Barack Obama's inauguration has extraordinary meaning for Brenda Hardy and she'll be there to witness history.
On Tuesday, at 11 a.m. Central Time, Obama will take the oath of office as the 44th President of the United States.
He will also be the first African-American president in the nation’s 220-year history.
Eunice High School guidance counselor Hardy will be one of the 1.5 to 4 million people expected to be in attendance, having picked up her inauguration ticket from the office of Congressman Charles Boustany on Wednesday.
Hardy will be seated in the handicapped section behind the reflecting pool at the National Mall.

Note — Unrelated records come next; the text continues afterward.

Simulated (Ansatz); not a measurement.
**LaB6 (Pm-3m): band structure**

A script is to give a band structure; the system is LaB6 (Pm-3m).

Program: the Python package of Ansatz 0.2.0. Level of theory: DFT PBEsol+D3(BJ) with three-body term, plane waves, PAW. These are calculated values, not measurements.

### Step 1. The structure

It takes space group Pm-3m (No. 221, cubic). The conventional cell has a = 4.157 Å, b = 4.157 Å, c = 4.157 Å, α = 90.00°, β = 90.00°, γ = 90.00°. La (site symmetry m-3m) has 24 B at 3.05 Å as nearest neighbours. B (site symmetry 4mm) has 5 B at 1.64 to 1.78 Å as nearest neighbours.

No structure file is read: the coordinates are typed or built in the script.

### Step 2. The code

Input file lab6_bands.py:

For Hardy, the event will have special significance. In 1952, her grandmother, Gertie Lawson, was one of the first three African Americans to vote in St. Landry Parish since Reconstruction ended in the 19th century.
Hardy will have a picture of her grandmother with her as she watches Obama’s inauguration.
Hardy herself marched during the Civil Rights movement in the 1960’s, and took part in sit-ins and demonstrations while a student at Xavier University in New Orleans.
During that time, Hardy said, she never imagined she’d see an African American president.
“We were just marching for equality, we weren’t even thinking about that,” Hardy said.
“I’ve always told my children they can be whatever they want to be. My father always told us we could be anything we want to be. But we never told them they could grow up to be president. There never was a role model for that.
“Now I can tell my grandchildren that they can even grow up to be president, because there will have been a role model for that. Barack Obama has shown that it can be done,” Hardy commented.
Hardy’s sister, Sheila Mouton, could barely contain her excitement over Obama’s impending inauguration.
“Being a former history teacher, I’m so blessed to be here, living through these historic times,” Mouton said.
“I’m so excited; if anyone still wonders if Dr. King’s dream is still alive, this is their answer,” said Mouton, who graduated from the first integrated class at Eunice High School, in the spring of 1970.
St. Landry Parish schools integrated in the fall of 1969, and the parish is still involved in a federal desegregation case that has lasted over 40 years.
For retired teacher and civil rights activist Clifton Lemelle, Obama’s election is a continuation of the work of Dr. Martin Luther King, Jr., whose birth and life’s work is commemorated in a national holiday on Monday and in a parade and special ceremony in Eunice today.
“King stirred up a movement, bringing all people together for the benefit of humanity, and Obama has brought people together of all races and socio-economic backgrounds, in the commonality of man,” Lemelle said.
Asked if during the time of the Civil Rights movement if he ever believed he’d see an African American president in his lifetime, Lemelle said, “I’ll be honest with you; no, I didn’t. When I saw Obama and his family step up onto that podium on election night, I cried, reflecting on my grandparents, my parents, my sisters, all those who have gone before, the humiliation they all went through.”
“When I raised my kids, I told them they could be a doctor, a lawyer, a teacher, but I never told them they could be president. Now I can tell my grandkids that,” Lemelle said.
Eunice Alderwoman Marguerite Frugé-Simpson, the first African American woman to sit on the city council, also said that Obama’s election is a sign of hope for future generations of all races.
“I think that there’s a possibility that people can be whatever they want to be, and I think we’ve reached that point, and I think it lets the younger people know that there’s no limit as to what they can achieve,” Frugé-Simpson said.
For Carlton Frank, of Frank Brothers Funeral Home in Eunice, the historic significance has not been lost.
“It’s been 40 years since the day Dr. King was assassinated, but the amazing thing is that his dream for all people is still alive,” said Frank, who serves as Master of Ceremonies for the annual city celebration of Dr. King’s birth, adding, “Barack Obama, he is the dream that Dr. King dreamed.”
“We made history, the United States made history, with his election.”
Ardessie Francois, also a retired teacher, noted the significance of the symbols Obama is using in his swearing-in, as well as the fortuitous circumstance that it falls the day after the national holiday celebrating King’s birth.
“Barack Obama is using the Bible once owned by Abraham Lincoln, who passed legislation to end slavery, in order to show the history that’s behind it all. All of this is tying in.”
Francois said she didn’t believe that she’d see an African American president in her lifetime.
“No, it was a dream, but the reality, I didn’t think it was possible. My grandfather would have said it’s not possible. My father would have said it’s possible, but not likely. My children would say, sure, it’s possible. Now my grandchildren will say, it happened,” Francois said.